A DEUTSCHE Bahn ICE train has run into the Channel Tunnel on the first of several tests in anticipation of the formal arrival of an ICE at St Pancras next week, when it is set to be welcomed by transport secretary Philip Hammond.
But the ceremony in London, on 19 October, will also be the latest milestone in the continuing friction between the French and German railway administrations, in which Eurostar is somewhere in the middle.
DB has been critical of Channel Tunnel safety rules, which it claims are designed to keep all but French passenger trains out of the Tunnel, in defiance of European Union rules on international open access.
One of the sticking points is the use of distributed traction, with motors under each coach, rather than separate power cars. The rule against distributed traction was intended to avoid the possibility of a motor fire breaking out under a train in the tunnel.
But the Anglo-French Intergovernmental Commission, which is the arbiter on the Chunnel rulebook, is presently consulting on the removal of some of the restrictions, now that the Tunnel has been open for 16 years.
The Eurostar board voted earlier this month to proceed with an order for ten Siemens Velaro-D train sets, which have distributed traction. However, the same is true of the equivalent product from French train-builder Alstom.

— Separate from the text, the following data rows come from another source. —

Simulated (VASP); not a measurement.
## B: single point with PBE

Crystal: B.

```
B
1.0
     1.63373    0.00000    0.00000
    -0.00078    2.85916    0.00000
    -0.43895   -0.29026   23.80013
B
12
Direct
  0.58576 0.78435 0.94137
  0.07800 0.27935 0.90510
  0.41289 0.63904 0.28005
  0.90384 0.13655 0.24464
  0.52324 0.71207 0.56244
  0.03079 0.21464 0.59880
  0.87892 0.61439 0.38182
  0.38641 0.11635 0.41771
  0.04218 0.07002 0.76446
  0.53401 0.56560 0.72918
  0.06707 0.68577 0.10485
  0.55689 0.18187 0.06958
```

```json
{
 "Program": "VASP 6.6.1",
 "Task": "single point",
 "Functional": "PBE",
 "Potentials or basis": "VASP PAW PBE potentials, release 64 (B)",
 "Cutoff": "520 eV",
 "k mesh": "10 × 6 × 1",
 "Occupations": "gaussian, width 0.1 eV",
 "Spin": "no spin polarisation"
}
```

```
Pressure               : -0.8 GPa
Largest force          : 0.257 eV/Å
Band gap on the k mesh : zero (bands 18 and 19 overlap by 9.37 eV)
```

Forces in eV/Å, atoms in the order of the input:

The new trains are intended to allow Eurostar to serve more destinations from 2014, probably including Amsterdam and possibly Geneva and Lyon as well. Services between London and German cities such as Frankfurt would also be possible.
Alstom has joined the French government in criticising the Eurostar order on safety grounds. The acquisition was approved, ironically, by a board on which the French state rail operator SNCF has a 55 per cent majority.
The current tests of German ICEs started on 13 October and are understood to include a full evacuation exercise inside the Tunnel on Sunday.
These tests are not merely the overture to next Tuesday's event: they also seem calculated to serve warning on both SCNF and Eurostar that DB intends to make international open access to London a reality -- if it possibly can.